Floyd Glover’s softball career started with the Indians and fellow Hall of Famer Henry Currie. His playing days took a turn for the worse, however, when he suffered a back injury while in the Marine Corps. That injury put an end to his days of playing competitive softball.
The injury didn’t put an end to his passion for the game, so he spent a lot of time in the early ‘60s watching games in the Daddy-O-Dailey League at Meyerling Park. That league showcased some of the great teams and great players of the time. In 1970 he was approached to serve as commissioner of the Chicago South Side League, a league that featured some of the best black teams of that era. He ran the league from 1971 to 1974.

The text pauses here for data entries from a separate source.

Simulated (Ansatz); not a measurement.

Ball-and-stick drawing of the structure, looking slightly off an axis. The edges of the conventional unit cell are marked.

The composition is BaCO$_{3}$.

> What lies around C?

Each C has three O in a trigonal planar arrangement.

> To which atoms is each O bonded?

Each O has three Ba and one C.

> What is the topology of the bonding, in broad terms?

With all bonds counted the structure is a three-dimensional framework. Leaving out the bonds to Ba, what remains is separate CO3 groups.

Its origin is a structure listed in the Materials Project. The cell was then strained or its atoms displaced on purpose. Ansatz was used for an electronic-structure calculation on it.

In 1975 he switched to manager when he took the reins of the Senators, featuring Hall of Fame player Henry Currie, Rick Monday and “Hammering Hank” Kemp. That partnership stated some classic softball games between the Senators and the Flamingoes at Kelly Park. In 1975, he took the Senators to their first Nationals. They captured third place that year at Marshalltown, Iowa. In the ‘80’s and ‘90s he managed the Dating Game, Flash, the Bandits the Windy City Bombers, and a re-organized version of the Senators called the Senators Siege. In all of the years Floyd Glover managed, his teams never finished below third place in any of the leagues where they competed. He is retired from the insurance business. He and his wife, Doris, have four children and six grandchildren. They live on Chicago’s South Side.